It’s been four months since George Floyd was killed in Minneapolis, Minnesota. Four months since the Third Precinct building of the Minneapolis Police Department was set on fire. Four months since international anti-police violence protests erupted. People of all races across the globe were paying attention. They were uniting to stand with Black people and call for an end to racist and violent policing worldwide. People were sharing books, films, and podcasts to help unlearn internalized anti-Black racism. They were boosting donation funds and links to petitions. They were sharing simple, bite-sized graphics about complex issues to help educate one another on systemic racism. You couldn’t scroll through Twitter or Instagram without seeing a video of the police brutalizing protesters. Four months ago, the world was watching. Now, they’ve turned away, returning to their old practices.
Many people still have “BLM” and “All Black Lives Matter” in their social media bios. We now have “Black Lives Matter” painted on various streets across the country. U.S. representatives went on national television clad in kente cloth. Despite these acts of solidarity, non-Black people are regressing as if these past four months haven’t happened at all. This isn’t solidarity—this is performance. It was all an act. And I hate to admit it, but this faux solidarity doesn’t surprise me in the least. Honestly, I was expecting this to happen. Non-Black people have successfully turned Black Lives Matter into a personality trait that can be weaponized against Black people whenever they see fit.
On Twitter, I’ve seen people I follow—Black people—be ruthlessly attacked with misogynistic and racist remarks by self-proclaimed allies of all races. People with “Black Lives Matter” in their social media bios. I saw a white South American mutual—someone I’d come to consider my friend—spend an entire evening, with the help of her friends, attacking Black Americans for our way of speaking. She was policing our words, our language. She then finished it off by saying that it wasn’t fair that she was forced to care about BLM. This particular comment stung. No one forced her to care about BLM. No one forced her to post about BLM. I naïvely assumed she was posting about it because she genuinely cared about our struggle—a struggle that many seem to forget is worldwide and not solely American. I had a stomach-churning realization: many people who were posting during the protests were only doing so because they felt that they had to, not because they genuinely cared.

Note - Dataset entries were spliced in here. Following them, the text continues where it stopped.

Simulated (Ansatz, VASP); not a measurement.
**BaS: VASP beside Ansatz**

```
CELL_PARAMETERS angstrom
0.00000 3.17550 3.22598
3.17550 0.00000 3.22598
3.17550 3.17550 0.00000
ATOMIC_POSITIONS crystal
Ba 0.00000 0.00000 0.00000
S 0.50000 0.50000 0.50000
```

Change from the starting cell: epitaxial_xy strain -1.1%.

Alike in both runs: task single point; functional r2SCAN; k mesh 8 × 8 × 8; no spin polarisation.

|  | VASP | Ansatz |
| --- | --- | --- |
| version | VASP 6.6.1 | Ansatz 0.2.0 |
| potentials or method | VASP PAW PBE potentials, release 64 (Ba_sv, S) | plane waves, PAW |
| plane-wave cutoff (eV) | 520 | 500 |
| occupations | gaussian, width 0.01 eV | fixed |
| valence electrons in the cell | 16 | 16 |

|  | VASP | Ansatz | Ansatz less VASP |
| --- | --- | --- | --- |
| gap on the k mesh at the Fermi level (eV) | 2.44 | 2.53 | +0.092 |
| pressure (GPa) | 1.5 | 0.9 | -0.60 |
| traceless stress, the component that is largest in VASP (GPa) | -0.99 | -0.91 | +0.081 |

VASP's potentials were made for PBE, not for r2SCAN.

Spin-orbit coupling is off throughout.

A week later, in response to the Emmy nominations, many Latino actors and viewers were rightfully criticizing the Television Academy for its blatant exclusion. A new issue arose, however, when they proceeded to throw Black actors and people under the bus. John Leguizamo shared an article that was worded in a way to purposely exclude Jharrel Jerome, who was the first Afro-Latino to win an acting Emmy for his role in When They See Us—a limited series in which Leguizamo also starred.
I proceeded to get into an argument with a Latina woman on Twitter—another self-identified ally—because of this. She refused to listen to me and told me I failed to understand her intent. But what “allies” fail to understand is that intent doesn’t matter. What truly matters is execution. If you intend to do or say something and it is poorly executed, that’s on you, not the Black community. If a Black person calls you out for what you said, it’s your job as an ally to amend your statement and check your anti-Black sentiment. Instead, she told me that I simply didn’t want to understand her statement and that she was an ally, so obviously she was immune from contributing to anti-Black racism. That belief, in and of itself, was truly irksome. Instead of taking responsibility for her harmful statements, she weaponized BLM against me. She shifted the blame back onto myself. That is harmful and just as bad as any other form of racism, whether people want to admit it or not.
Black Lives Matter isn’t a personality trait or a costume that one can take on and off. It is a struggle that never ends. If you call yourself an ally and then proceed to weaponize BLM and allyship against Black people, you aren’t an ally. You aren’t a friend of the Black community. You don’t have the right, nor the range, to call yourself one. I would rather have your unabashed hatred than your performative allyship. Over these past four months, many people have donned the costume of an ally to evade criticism while still being racist to Black people. BLM being injected into the mainstream has led to its bastardization. This happened with Martin Luther King Jr; it happened to the civil rights movement of the 1960s as well. It has happened over and over again. And for that, I will always be angry.